I'm a bit late to the party but I wanted to sort of do a different tack on this. The bottom line is that all this was talked about, by smart people, in the years leading up to the 1996 telecommunications act. People far smarter than us hashed all this out and every argument here was repeated there.
"The Plan" -- the core of "The Plan" -- then was to decouple infrastructure from services. At the time, the oligopoly of telcos and media companies still thought their cloud was enough to maintain their strategic advantage (or anti-competitive advantage) and one of the big concessions offered by the government, beyond just public funding for private infrastructure, was access to more wireless bandwidth.
They even talked about how we should have wireless phones that could do many many different frequencies and how awesome it would be if we decoupled the wireless infrastructure from wireless providers.
From a strictly utilitarian point of view, it DOES make sense that municipalities only build one set of wired infrastructure.
It might be fun to have cities that ran fiber and see how the different companies doing different services over the same fiber could get along.
Instead of 'inventing' new things.. My view is that we ought to move backwards along the timeline since this path is broken. Backtrack in other words. Make no mistake -- Title II's provisions are onerous. But that's the great thing and the point everyone is missing. The FCC can say 'hey, we're not going to hold everyone to X' And that's legal. What's not legal is for the FCC to say 'hey, follow rule X we just made up' -- that's why Comcast/Verizon sued. And won. The FCC has no power to make laws.. only to enforce them. Title II is a super minor blip 'backwards' on this timeline that might, maybe, make these companies say 'oh crap, we'd better do as they ask or they're going to turn the screws'
If someone looked at this with a 10 or 20 year perspective, one would find the level of manipulation and subterfuge from these entities goes well beyond any antitrust or anticompetitive behavior. That's the problem -- this debate is not reasonable.

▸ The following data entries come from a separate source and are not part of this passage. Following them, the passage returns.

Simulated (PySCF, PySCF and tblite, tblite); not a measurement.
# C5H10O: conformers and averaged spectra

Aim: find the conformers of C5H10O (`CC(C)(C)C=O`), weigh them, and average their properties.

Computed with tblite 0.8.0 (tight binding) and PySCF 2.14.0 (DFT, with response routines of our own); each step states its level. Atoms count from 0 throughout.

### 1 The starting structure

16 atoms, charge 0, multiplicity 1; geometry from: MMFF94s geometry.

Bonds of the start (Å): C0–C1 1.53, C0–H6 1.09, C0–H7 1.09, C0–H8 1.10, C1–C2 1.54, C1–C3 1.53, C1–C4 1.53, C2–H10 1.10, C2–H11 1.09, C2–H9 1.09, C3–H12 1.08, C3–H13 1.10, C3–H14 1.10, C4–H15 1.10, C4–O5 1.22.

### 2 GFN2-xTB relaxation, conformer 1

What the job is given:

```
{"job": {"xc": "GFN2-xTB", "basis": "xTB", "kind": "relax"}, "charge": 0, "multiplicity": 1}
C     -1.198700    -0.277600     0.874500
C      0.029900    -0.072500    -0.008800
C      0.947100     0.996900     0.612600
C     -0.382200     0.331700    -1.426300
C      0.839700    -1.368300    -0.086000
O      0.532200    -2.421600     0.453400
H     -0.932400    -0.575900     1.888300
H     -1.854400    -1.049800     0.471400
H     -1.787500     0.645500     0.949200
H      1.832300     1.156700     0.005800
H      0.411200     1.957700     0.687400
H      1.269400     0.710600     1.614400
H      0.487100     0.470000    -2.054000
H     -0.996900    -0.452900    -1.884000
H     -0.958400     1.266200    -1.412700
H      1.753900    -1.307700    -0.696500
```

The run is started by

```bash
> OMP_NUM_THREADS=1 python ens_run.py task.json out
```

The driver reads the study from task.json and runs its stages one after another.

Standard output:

the move from title II to title I about 10-15 years ago was 30 minutes of paperwork. Ostensibly, the move back is 30 minutes of paperwork, too. Once that's done it's what the FCC elects to enforce that determines the level of screw-turning that happens on these companies. Right now, essentially, they're squealing like a stuck pig over what is essentially not even a direct threat -- it's merely the threat of threats that actually carry some weight.
Consider that tomorrow the entire cable industry could die. Overnight HBO and every other content creator switches to a direct-to-consumer model. That cuts out cable companies as middlemen and that, truly, is the reason these companies are so terrified and are acting in such bad faith.
When you look at it from this perspective and you realize that distribution of things like "Jersey Shore" has resulted in so much profit for these companies that they are terrified of losing that revenue stream, you will weep for society.